How we perceive God will dictate how we live our life. Just as importantly, how we see ourselves, in relation to Him, will orchestrate all that we are and do in this world.
We live in a success-driven world. So, knowing how God sees and feels about failure is absolutely vital.
“For you see your calling, brethren, that not many wise according to the flesh, not many mighty, not many noble, are called. But God has chosen the foolish things of this world to shame the wise, and God has chosen the weak things of the world to put to shame the things which are mighty; and the base things of the world and the things which are despised God has chosen…”
It’s official. God loves a failure! He, apparently, did not want the beauty of His nature and the glory of His Kingdom solely to be represented by the great, the good and the clever. He did not want a Who’s Who of humanity to portray His own magnificence. He chose and continues to choose people who have a history of failure.
I believe He chose them because He wanted to love them in such a way that they would always be safe and whole, whether they were successful or not. He chose them so that His love could heal their foolishness.
He has a plan to make us successful by using failure for us and not against us.
A big part of that plan is to love us in exactly the same way that He loves Jesus. We are not loved only because we succeed in Christ. We are loved fully because we are in Him.
God loves me for me — not for what I can do. This is the single most empowering thing we can internalize in life. In my weakness, I am lovely to God. He allows us to fail when He could have prevented it — maybe because He wants us to see how much we are loved when we can’t do anything right. He gives us freedom to fail and His intention is to show us that we are still His beloved. His love for us is not based on how well we do!
In the love of God, we cannot fail; we can only make mistakes and mistakes have already been covered by the cross.

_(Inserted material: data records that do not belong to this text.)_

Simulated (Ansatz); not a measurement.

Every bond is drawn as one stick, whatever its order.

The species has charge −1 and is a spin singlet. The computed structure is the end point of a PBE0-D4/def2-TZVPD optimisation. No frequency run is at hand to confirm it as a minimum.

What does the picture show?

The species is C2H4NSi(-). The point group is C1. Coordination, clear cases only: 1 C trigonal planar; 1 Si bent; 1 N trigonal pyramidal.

This kind of love helps us to relax about ourselves and our lives. In mistakes, we understand how lovely we are to the Lord. That is what empowers us to overcome failure as a negative construct and wield it into a weapon that propels us into developing our destiny.
Everything God does is relational. He’s bent on turning every circumstance around so that we discover the height, depth, length and breadth of His love.
We are a work in progress. No one condemns the artist of an unfinished picture. Instead we look at it, like God does, loving it for what it is today and picturing what it could become. We wonder, we imagine and we are excited by the possibilities!